In the weeks leading up to our Lucknow trip, we’d share with our guests little morsels like the ones below on the culture, art and history of the city to whet appetites for the feast ahead. Here are just a few facets of this historical destination.
This elegant portrait of Emperor Farrukhsiyar (r.1713-19) is exceptional because of the fine quality of the painting throughout, especially the carpet, clothing, jewellery and chair in the foreground and the riverscape and distant landscape in the background. The lower part of the painting, comprising the terrace scene and the near bank of the river, is datable to the reign of Farrukhsiyar and is typical of the fine quality and restrained compositional style of work produced in first quarter of the eighteenth century at Delhi by artists such as Chitarman II, also known as Kalyan Das. The background, comprising the river, the boats and the distant landscape on the further shore, has been added in the third quarter of the eighteenth century and is typical of Awadh work of the period. The combination of styles reflects the development of painting in Lucknow in the mid-century, when artists were keen to break away from the Mughal style composition and include realistic landscape settings. Specifically, the widespread use of aerial perspective to create distant landscape vistas in the backgrounds.
‘Ulfat ki nai manzil ko chala’ is a timeless classic written by the lyricist Qateel Shifai, who was born in Haripur, towards the north west reaches of British India in 1919. He wrote beautiful Urdu poetry some of which was set to music in the ghazal form. The ghazal, a so-called light classical form, is grounded in Hindustani Classical music. Whether sung in Arabic, Persian or Urdu, the ghazal is a form where much is left to the listener’s imaginative powers. What sounds like a tale of love is open to interpretation and may be both sacred and profane. Some nuances are beyond interpretation and the explicit is seldom desirable. Nowhere is this duality more evident than in the languid and plaintive voice of Iqbal Bano who gives the poignant lyrics new ambiguities. This ghazal has also been a favourite of movie-makers through the ages and perhaps its most haunting rendition is from Mira Nair’s 1997 film ‘Kamasutra’. Listen here.

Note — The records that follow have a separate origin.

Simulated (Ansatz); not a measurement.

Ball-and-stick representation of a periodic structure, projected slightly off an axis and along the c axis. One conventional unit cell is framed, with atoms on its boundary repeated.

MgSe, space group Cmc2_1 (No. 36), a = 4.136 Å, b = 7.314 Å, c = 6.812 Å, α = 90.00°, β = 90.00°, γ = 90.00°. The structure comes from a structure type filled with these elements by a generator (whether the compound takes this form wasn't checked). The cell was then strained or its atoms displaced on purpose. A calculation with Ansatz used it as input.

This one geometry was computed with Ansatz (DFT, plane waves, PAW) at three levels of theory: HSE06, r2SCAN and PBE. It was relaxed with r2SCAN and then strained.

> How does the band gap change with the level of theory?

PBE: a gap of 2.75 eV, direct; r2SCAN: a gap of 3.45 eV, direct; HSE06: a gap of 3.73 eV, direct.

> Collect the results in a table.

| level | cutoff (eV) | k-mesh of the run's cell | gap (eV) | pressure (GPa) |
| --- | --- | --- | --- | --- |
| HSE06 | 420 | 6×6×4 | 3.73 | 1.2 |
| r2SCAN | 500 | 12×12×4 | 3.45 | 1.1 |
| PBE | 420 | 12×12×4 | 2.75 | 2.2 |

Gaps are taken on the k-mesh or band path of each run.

Perhaps one of the greatest tragedies of 19th century India was the brutal destruction of Lucknow, in the revolt of 1857. Considered by contemporary visitors to be one of the most beautiful cities in the world at the time and compared to Vienna and Paris, the city never regained its old beauty. Today, Lucknow is a bustling city rapidly growing, with motorways and info-tech parks. There is little memory of its past glory or its terrible destruction. You will have to visit the ruins of the Lucknow residency, located in the Qaisarbagh area of Lucknow, to see signs of the battle that saw an entire city rising in revolt for freedom. Read here.
In a review of the book ‘Chikankari, A Lucknow Tradition’ by Paola Manfredi, journalist Mehru Jaffer sums up how this craft symbolises the city’s inclusive spirit: “The master craftsman may be male while most of the needle work is done by women. The designers can be both male and female, and often mostly Muslim. However, the carpenters who carve designs on wooden blocks belong to a different community. The embossing of designs with wooden blocks on textile is done by someone special while the tailoring of the embroidered pieces is the expertise of another. The needlework is the job of mostly Muslim families but those who sell the finished product are mainly Hindu businessmen.” Read more.
Thanks to its proximity to Kannauj, dubbed as the perfume capital of India, Lucknow is a great place to pick up a vial or two of ittar. These all-natural, alcohol-free fragrances are distilled from herbs, flowers, leaves and even soil from the Ganges—this last is used to create Mitti Ittar, which promises to have you smelling like the earth after the first rains. One of the most historic of the city’s perfumeries is Sugandhco, whose origins date back to 1850. Drop by at this landmark in Janpath Market, or pick up your signature scent from their online store.
“The presiding genius of the defence is Huzrat Mahal, Begum of Lucknow, whose son, a boy of fourteen years of age, is the puppet king of Oude.” This is how Irish war correspondent Sir William Howard Russell introduces the first and only queen of Awadh, and one of the heroes of the 1857 Uprising. After her husband Nawab Wajid Ali Shah’s kingdom was annexed by the East India Company, the Begum fought ferociously to keep the British off her land and restore the throne to her young son. It was under her watch that the months-long siege of Lucknow was conducted. Read more about her and the other women leaders of 1857 here—Begum Hazrat Mahal is not the only Lucknawi on the list, either.
You wouldn’t guess it from looking at the quotidian bustle of Aminabad market today, but this neighbourhood once witnessed an incredible act of bravery by an unsung freedom fighter. In 1935, Gulab Singh Lodhi was shot dead by British officers for attempting to hoist the tricolour in Aminuddaula Park, which has since been renamed Jhandewala Park. In fact, Aminabad had a proud history of flying the Indian flag and leaders like Jawaharlal Nehru and Subhash Chandra Bose addressed crowds at the same park, seven years before the martyrdom of Lodhi. Read more about the cultural, literary and historical heart of Lucknow here.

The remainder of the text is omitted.